Revise, edit and proofread
Revising and editing your work
Writing is an iterative process, which means that you may produce several drafts of a piece of work.
When you write your first draft you need to be free to explore, develop and try out new ideas and approaches. Your work will grow naturally and will be less structured and more expansive. Worrying too much about making your first draft perfect may slow your progress and restrict your thinking. You can refine your writing later on.
It is important that you leave time to revise, edit and proofread your writing. We suggest that you:
- build it into your overall plan and timings
- leave a day between each stage of the process so you can look again at the content with fresh eyes
- try to read your writing from your audience's point of view.
Revising is about checking the overall structure and coherence of your work, and making sure the contents are relevant to the topic.

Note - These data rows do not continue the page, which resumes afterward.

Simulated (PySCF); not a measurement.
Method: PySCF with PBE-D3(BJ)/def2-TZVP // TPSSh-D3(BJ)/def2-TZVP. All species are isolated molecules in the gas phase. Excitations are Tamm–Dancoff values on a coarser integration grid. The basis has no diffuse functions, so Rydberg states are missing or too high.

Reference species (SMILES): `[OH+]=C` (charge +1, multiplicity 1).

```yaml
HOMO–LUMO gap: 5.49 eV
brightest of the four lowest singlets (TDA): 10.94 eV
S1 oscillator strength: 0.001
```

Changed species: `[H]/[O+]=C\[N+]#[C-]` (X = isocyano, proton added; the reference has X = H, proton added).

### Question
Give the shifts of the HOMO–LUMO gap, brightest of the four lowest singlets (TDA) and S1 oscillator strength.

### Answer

First of all, you should read your work from start to finish, to help you think about the structure of the argument. You might find that you want to move paragraphs or sections to a different place to make the argument flow better.
This is also when you should check that each paragraph helps answer the question and contains some critical analysis.
- Have I answered the question?
- Is there a coherent and logical argument?
- Does it stay focused on the topic?
- Is it structured to help guide the reader smoothly through your argument?
- Are the introduction and conclusion clear and focused?
Reverse outlining technique
To make revising easier, we recommend the “reverse outlining” technique.
Write the main idea from each paragraph in a numbered list (or on separate sticky notes). Look at the list you have created and check for repetition, coherence, relevance, and whether the ideas are in a logical order. If they are not, rearrange or remove ideas until you reach a structure that makes most sense to you. You can then adjust your written work to match the new structure.
Editing is about checking for sense and accuracy. It is a positive rather than a destructive process, as you are perfecting what you have already written.
When you edit your work, ask yourself:
- Is it clear and readable?
- Does it stay within any word counts?
- Are my sentences in a logical order?
- Have I used signposting vocabulary to show the structure of my argument?
- Have I used the correct academic voice and tenses?